Hammerhead Gangs Around the Galapagos Islands
The hammerheads of the Galapagos are intrigued by divers. They sniff around, poking their nose towards tanks and wondering where these strange ungraceful swimmers came from. Schools of over 100 hammerheads won’t just swim past waving hello. They’ll stop and swarm around divers, inspecting the potential dinner menu and then moving on. At least, that’s what they currently do. Surely you can’t keep tempting predators like this?
A range of Galapagos dive operators offer this trip.
Gray Reef Sharks on Palau
Immense gray reef sharks lounge around the tropical water of Palau, seemingly uninterested in divers but always ready to snap off a bloody tuna corpse that’s floating through the water. A gray reef shark confirms all preconceptions about the ocean’s greatest predator. It’s large, swift, and unpredictable, staring you straight in the eyes and then whipping around to approach from behind. Don’t trust them. Just marvel at their prehistoric beauty before drinking cocktails in coconuts to reduce the heart beat.

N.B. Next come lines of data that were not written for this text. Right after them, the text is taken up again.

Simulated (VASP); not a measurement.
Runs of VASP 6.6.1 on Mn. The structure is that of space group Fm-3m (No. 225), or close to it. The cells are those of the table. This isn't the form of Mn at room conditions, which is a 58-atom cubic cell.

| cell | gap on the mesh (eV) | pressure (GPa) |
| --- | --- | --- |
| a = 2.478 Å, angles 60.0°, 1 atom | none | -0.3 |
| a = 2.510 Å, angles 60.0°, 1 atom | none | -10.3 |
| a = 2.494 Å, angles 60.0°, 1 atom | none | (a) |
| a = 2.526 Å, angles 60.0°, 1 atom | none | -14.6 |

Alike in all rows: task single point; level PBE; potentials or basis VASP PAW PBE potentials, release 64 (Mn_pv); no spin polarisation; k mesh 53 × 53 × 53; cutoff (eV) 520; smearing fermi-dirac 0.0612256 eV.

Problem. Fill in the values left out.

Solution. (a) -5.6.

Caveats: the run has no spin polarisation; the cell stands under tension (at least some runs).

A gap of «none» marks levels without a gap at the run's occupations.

Thresher Sharks in the Philippines
Most of this list offers almost guaranteed shark sightings. So let’s finish with something completely offbeat and obscure. Most professional divers will go a lifetime without seeing a thresher shark, and you’ll need to commit for a few days to see their giant hulk in the murky waters of Monad Shoal. Descend to a platform and wait. Keep waiting. Then ascend and come back tomorrow. But this time, pairs of humongous dark eyes dance through the green water and the deep water threshers pass before inspired eyes. They put on a show, gliding around the shallow waters before returning to the depths.